Tuesday, March 20th, 2007

Hard to believe we’re still not done with the tour de Ghana posts, even though we finished the actual trip back in January. Lots of stuff has happened since then, and we will eventually blog about some of it. It would help if we thought that anyone was reading any of this. Anyone out there? Anyone?

On the last day of our tour de Ghana, we stopped at the Cedi Bead Factory. They make recycled glass beads here. Although many Ghanaian men, women and children wear beads, many of the beads made here are exported to Europe, Asia and North America. While we were there, they were fulfilling an order from Japan.

There’s more than one way to make recycled glass beads. One way is to start with glass that is already colored, such as green bottle glass. Another way is to start with clear glass and add color to it. In either case, the glass is ground up into fine particles, put into molds and then baked in an outdoor oven at a very high temperature.

bead oven

When the beads come out of the oven, their color is not apparent. This man places them in a basic cement basin and douses them with water.

before beads are washed

After they’ve been washed, you can see how pretty they are. These are particularly large beads.

after beads are washed

Many of the beads have designs on them. We thought at first that the designs were painted on, but actually they are created when the glass is still in powder form. The bead makers add different colors of powdered glass to the mold and create designs by moving the powder around with small, toothpick-like tools. The result is like a miniature version of those colored sand sculptures inside glass vases that you see for sale in sea shell shops at the beach in the US. When the beads bake, the color sets.

The entire procedure is extremely labor intensive. Each bead is made by hand.

This woman is stringing some finished beads to prepare them for sale.

stringing beads

Yes, we bought some. How could we not?

From Upper East to Volta Region

Friday, March 2nd, 2007

Okay, so we finished our Tour de Ghana over a month ago, but we are only now finishing blogging about it. Sorry.
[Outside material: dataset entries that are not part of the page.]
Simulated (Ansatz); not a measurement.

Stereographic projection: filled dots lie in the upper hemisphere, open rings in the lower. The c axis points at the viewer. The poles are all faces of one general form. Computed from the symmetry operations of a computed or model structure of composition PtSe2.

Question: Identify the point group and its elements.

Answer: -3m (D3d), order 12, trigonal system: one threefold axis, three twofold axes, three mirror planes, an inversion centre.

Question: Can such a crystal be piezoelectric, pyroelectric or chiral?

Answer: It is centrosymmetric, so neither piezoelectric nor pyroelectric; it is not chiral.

From Sirigu, we toured around the surrounding area. Near a little village called Bongo, there is a large balancing rock at the top of a hill that resonates when struck. We asked a couple of kids to take us there, but soon more kids joined us till there were about 15. Fortunately, they were nice kids. Some of them did a little dance for us while others “played” the rock. Here’s how they might look on an album cover.

Bongo kids

Our jaunt through Tongo and Tengzug was less enjoyable. When we opted not to take a paid tour, a man on a bicycle chased us down to make sure we didn’t get out of the car to take photos on our own. Can a person photograph balancing rocks in the sunset without paying? Apparently not in Tongo/Tengzug.

That night we slept in a hotel in Tamale. Woke up with a mysterious, itchy rash on my arm. Emily had a salve for me to apply to it, thank goodness. Hooray for thoughtful friends and Smile’s Prid Homeopathic Salve.  Boo for crummy hotels.
We decided to return to Accra via the Volta region rather than retracing our steps. Although the description of the Tamale-Bimbilla-Nkwanta-Hohoe route in the guidebook was discouraging, we were determined and resigned ourselves to an all-day drive. Well, I guess the road has improved a great deal since the book was written because travel time was a LOT faster than we expected. Dusty, though.

The Volta region is greener and hillier than the north, and we enjoyed seeing the different landsape. After a night in Hohoe, we headed to the Mountain Paradise Lodge in Biakpa. They have basic accomodations with no electricity, but it’s actually pretty nice. We took a guided hike. Parts of it were challenging and even required a rope.

G climbing up rope

On the same hike we came across a mound of earth that had something cooking inside of it. It turned out to be charcoal. We learned that charcoal does not come from the supermarket or hardware store after all.
The man who made the charcoal farms cocoa and cassava in the area. He also makes his own palm oil, the most commonly used cooking oil here. Dan raised a bottle with him.